On 21 October, western Japan was hit by a strong quake measuring 6.2 on the Richter scale, reported the US Geological survey.
The quake, at a shallow depth of 10 kilometres, struck shortly after 2:00 pm (0500 GMT) in Tottori prefecture. Initially, the USGS had pegged the quake's magnitude at 6.6 before downgrading it.
Public broadcaster NHK quoted local officials as saying they had received reports that a house collapsed in the town of Yurihama, while fires broke out in another part of the prefecture, without giving details.
In Kurayoshi City, the fire department reported receiving seven emergency calls for injuries. Television images showed severe shaking in the region.
"We felt fairly strong jolts, which I think were the biggest in years, but we have not seen any damage or things falling," Suminori Sakinada, a local government official, told AFP.
Bullet train services were suspended in the area, while nearly 40,000 homes were left without electricity as the quake damaged power lines, officials said. NHK said switched-off nuclear reactors in the region were not affected.
Japan sits at the junction of four tectonic plates and experiences a number of relatively violent quakes every year, but rigid building codes and their strict enforcement mean even strong tremors often do little damage.

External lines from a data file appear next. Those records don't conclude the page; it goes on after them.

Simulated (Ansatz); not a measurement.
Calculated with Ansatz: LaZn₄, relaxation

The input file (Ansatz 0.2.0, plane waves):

A massive undersea quake however that hit in March 2011 sent a tsunami barrelling into Japan's northeast coast, leaving more than 18,000 people dead or missing, and sending three reactors into meltdown at the Fukushima nuclear plant.
In April, two strong earthquakes hit southern Japan's Kumamoto prefecture followed by more than 1,700 aftershocks, and left at least 50 dead and caused widespread damage.